Talking with Islamists the Only Route to a Lasting Peace

This article first appeared in the 4 April 2008 edition of The Irish Times and is reproduced here with their kind permission.

In the Middle East you don’t make peace with friends , you make it with distasteful enemies, writes Richard Whelan.

Jonathan Powell, the British civil servant who played a central role in the negotiations leading to the powersharing government in Northern Ireland, says the West must keep a line of communication open with Islamic militants.

“There’s nothing to say to al-Qaeda and they’ve got nothing to say to us at the moment, but at some stage you’re going to have to come to a political solution as well as a security solution. And that means you need the ability to talk,” the man who was Blair’s chief of staff from 1995 to 2007 told the Guardian recently.

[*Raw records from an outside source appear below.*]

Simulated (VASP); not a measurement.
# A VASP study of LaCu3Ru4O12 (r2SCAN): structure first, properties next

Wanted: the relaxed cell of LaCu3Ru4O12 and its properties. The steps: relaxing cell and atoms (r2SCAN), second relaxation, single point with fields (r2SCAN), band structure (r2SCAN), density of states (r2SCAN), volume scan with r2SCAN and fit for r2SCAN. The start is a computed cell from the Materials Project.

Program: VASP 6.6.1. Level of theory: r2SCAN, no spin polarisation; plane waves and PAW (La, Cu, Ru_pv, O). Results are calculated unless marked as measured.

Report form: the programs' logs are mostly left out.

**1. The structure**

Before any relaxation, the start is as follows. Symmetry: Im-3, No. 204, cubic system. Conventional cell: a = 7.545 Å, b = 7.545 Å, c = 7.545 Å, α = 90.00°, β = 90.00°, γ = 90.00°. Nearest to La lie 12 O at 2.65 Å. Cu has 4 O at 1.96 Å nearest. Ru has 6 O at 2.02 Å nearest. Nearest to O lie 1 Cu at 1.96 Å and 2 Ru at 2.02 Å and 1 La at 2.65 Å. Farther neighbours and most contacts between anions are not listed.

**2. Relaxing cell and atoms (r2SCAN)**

Powell describes secret meetings with Gerry Adams and Martin McGuinness since 1997, after the IRA Canary Wharf bomb in London, in his book Great Hatred Little Room: Making Peace in Northern Ireland, published this week. In time this contact led to British and Irish civil servants drafting statements for issue by the IRA, as is revealed in the new edition of The Far Side of Revenge by Irish Times journalist Deaglán de Bréadún, just published.

“It is very hard for democratic governments to admit to talking to terrorist groups while those groups are still killing people,” Powell’s book notes. Yet we know that John Major’s government kept talks going with the IRA despite the Warrington bombs in 1993 which killed two children, Jonathan Ball and Tim Parry, and injured 54.

In the wider world where Hamas and al-Qaeda live, the people of Manhattan and other 9/11 victims and those of London, Bali and Madrid have the same right to live in peace as the rest of the world, and not to be sacrificed on the altar of demands for the restoration of the Islamic Caliphate (empire) of old. Israel demands security for its citizens and an end to Hamas rocket and suicide attacks. Palestinian demands for an end to attacks and a state and space to make a living in peace are no less valid.

The traditional IRA demand was for a united Ireland. But when the IRA’s representatives got to the negotiating table, the eventual outcome was powersharing. Hamas wants – believe it or not – the return of Andalucia in Spain, and all other lands conquered or occupied by Islam since the time of the Prophet Muhammad some 1,300 years ago. Hamas professes a particularly virulent form of anti-Semitism, inherited from its “parent” organisation, the Muslim Brotherhood, which had ties to Nazi Germany. The Hamas covenant (constitution) requires Muslims to carry out the sacred duty of jihad, until the “World Jewish conspiracy” is defeated. The covenant quotes the Protocols of the Elders of Zion and attributes all wars and revolutions to the supposed machinations of Jews. These include the French and Russian revolutions, the first and second world wars, and subsequent wars, while identifying the UN as part of this conspiracy. This jihad will only end with the reconquest of occupied Islamic lands. The covenant reminds the faithful that these lands are waqf, sacred endowments from God that can never be given away.

Al-Qaeda shares many of Hamas’s objectives, differing only on the tactics employed to achieve them. Religion is to be at the centre of all life and activities, with Islam being the dominant force; the Islamic Caliphate is to be re-established worldwide.

Clearly, that cannot happen overnight. To overcome the Israeli and other obstacles, Hamas proposes a truce. Thus a Hamas-Israel ceasefire could be brokered, were the Israelis so minded. And the Hamas side can take comfort in their reading of Islamic jurisprudence, which effectively allows them to reopen hostilities at a time of their choosing. Israel may be forgiven for looking that truce gift horse in the mouth.

Powell’s argument that a line of communication must exist is well founded. “You don’t make peace with friends. You make it with very unsavoury enemies,” Yitzhak Rabin, the assassinated prime minister of Israel, said. But those who must do the talking with Islamic militants need our support. They need infinite patience, and they must never lose sight of the difficulty of getting hardliners to modify their core views – as they must.